One of the great joys of the past few years has been getting to know some of the remarkable people in the Frederick area. Dean and Maria Calcagni, much involved in autism issues, are included in that for me. When I first met Dean, he informed me that he is an anesthesiologist. “Wonderful!” I said. “We’re in the same business. I’m a preacher!” (I’ll let you work on that!) Dean’s second comment was more important. When I said I would be preaching on Memorial Day weekend, Dean said simply, “Memorial Day is important to me.”
Well, Memorial Day is an important day for many of us. All veterans, living or dead are remembered on Veteran’s Day in November, but on Memorial Day our thoughts turn to those who are no longer with us. Especially on this day, we remember those who did not come home. As I say those words, I suspect there is hardly a person here did not think of someone special—a family member, a colleague, or perhaps a childhood friend whose life was ended all too soon by war. For me, that will always be my cousin, Neil Collier. For reasons I do not fully understand I would like to tell you a little about Neil today.
Neil was the oldest of three sons born to my Uncle Rex and Aunt Pauline. After Pearl Harbor, Uncle Rex, an editorial writer for the Evening Star newspaper in Washington, was called back to service in the navy. Rex and Pauline’s youngest child Jack was too young to serve, but their two oldest sons, Neil and Bill, enlisted. Bill, the middle son, flew a Hellcat off the carrier Belleau Wood in the Pacific. Bill survived the war, but he never forgot it. When Alzheimer’s prevented Bill from knowing who I was, or even what he had for breakfast, Bill remembered in detail the Hellcat he flew and his July 28, 1945, attack on the battleship Ise in Kure Harbor, Japan. Twenty year-old kids do not forget such things, ever.
Bill’s older brother Neil joined the Army Air Force. A portrait of Neil on the library wall of his home was enough to show his promise: handsome, capable, outgoing, with a hint of a smile, and eyes looking full ahead. That portrait and my mother’s comments about his potential were the only ways I ever knew my cousin Neil. Neil was assigned to fly the Burma Hump in a C-47, airlifting supplies from India across Burma and into China. That route across the Himalayas has been called, justifiably, the most dangerous air route of any war. It surely was for Neil.

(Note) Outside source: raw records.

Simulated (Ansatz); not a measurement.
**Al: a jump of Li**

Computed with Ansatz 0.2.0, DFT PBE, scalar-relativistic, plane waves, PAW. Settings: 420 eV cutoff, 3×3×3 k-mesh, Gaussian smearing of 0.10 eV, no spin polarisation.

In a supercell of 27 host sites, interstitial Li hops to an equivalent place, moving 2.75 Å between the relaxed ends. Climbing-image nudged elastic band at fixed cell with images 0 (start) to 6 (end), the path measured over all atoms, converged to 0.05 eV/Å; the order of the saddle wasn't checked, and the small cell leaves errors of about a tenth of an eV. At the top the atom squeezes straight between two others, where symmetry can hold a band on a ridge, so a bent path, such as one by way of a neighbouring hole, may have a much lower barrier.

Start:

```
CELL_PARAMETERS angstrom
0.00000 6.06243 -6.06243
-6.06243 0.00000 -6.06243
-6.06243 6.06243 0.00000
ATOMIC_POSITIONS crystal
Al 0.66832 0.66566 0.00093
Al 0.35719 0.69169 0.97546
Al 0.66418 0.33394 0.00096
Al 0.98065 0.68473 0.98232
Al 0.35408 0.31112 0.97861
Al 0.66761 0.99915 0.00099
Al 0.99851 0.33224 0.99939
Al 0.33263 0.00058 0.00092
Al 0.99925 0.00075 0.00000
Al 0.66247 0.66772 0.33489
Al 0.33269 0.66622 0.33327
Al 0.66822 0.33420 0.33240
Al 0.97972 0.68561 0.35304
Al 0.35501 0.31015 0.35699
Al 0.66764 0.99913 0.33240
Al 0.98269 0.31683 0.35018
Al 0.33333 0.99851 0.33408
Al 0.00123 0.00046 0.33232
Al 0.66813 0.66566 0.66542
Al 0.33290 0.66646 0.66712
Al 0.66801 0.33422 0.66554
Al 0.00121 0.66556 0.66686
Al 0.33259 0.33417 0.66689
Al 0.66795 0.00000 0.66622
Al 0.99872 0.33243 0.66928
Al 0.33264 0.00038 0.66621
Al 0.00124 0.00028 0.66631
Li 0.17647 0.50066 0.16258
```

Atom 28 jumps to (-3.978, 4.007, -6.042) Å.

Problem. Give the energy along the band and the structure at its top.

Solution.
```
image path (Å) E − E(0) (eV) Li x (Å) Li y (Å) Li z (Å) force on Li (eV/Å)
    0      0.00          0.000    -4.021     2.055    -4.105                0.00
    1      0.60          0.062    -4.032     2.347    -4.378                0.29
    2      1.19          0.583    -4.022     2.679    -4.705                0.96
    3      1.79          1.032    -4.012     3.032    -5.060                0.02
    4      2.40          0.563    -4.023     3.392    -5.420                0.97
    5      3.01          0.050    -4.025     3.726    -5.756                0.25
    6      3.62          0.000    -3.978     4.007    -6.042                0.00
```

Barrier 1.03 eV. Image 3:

One fateful day, Neil and six other crewmen took off one day in bad weather—the weather was almost always bad—and Neil’s plane went down in the Burma jungle. The search team which located the wreckage found six shallow graves. One of the crew had survived the crash. One of the crew had survived, buried his comrades, and wandered off into the jungle, seeking a rescue and a homecoming. Aunt Pauline was confident it would be Neil. If anyone could make it, it would be Neil. Dear God, let it be Neil. Again and again, let it be Neil. And day after day, month after month, Pauline waited, hoping for a phone call, a knock on the door, a homecoming.
Aunt Pauline’s waiting ended one clear spring morning at Arlington as a flag draped coffin was carried to its final resting place. Following a twenty-one gun salute, the flag was precisely and gently folded and presented to my aunt. Perhaps it was when she was given that flag, I don’t know; but somewhere in the midst of it all, Aunt Pauline knew what Uncle Rex, Bill, Jack and the rest of us had known for so long: Neil, her first-born child, was never coming home. In his letter to Mrs. Bixby, Abraham Lincoln would speak, of “the solemn pride that must be yours, to have laid so costly a sacrifice on the altar of Freedom.” Aunt Pauline must have known that pride, also, but the pain of that loss, in many ways, never left her.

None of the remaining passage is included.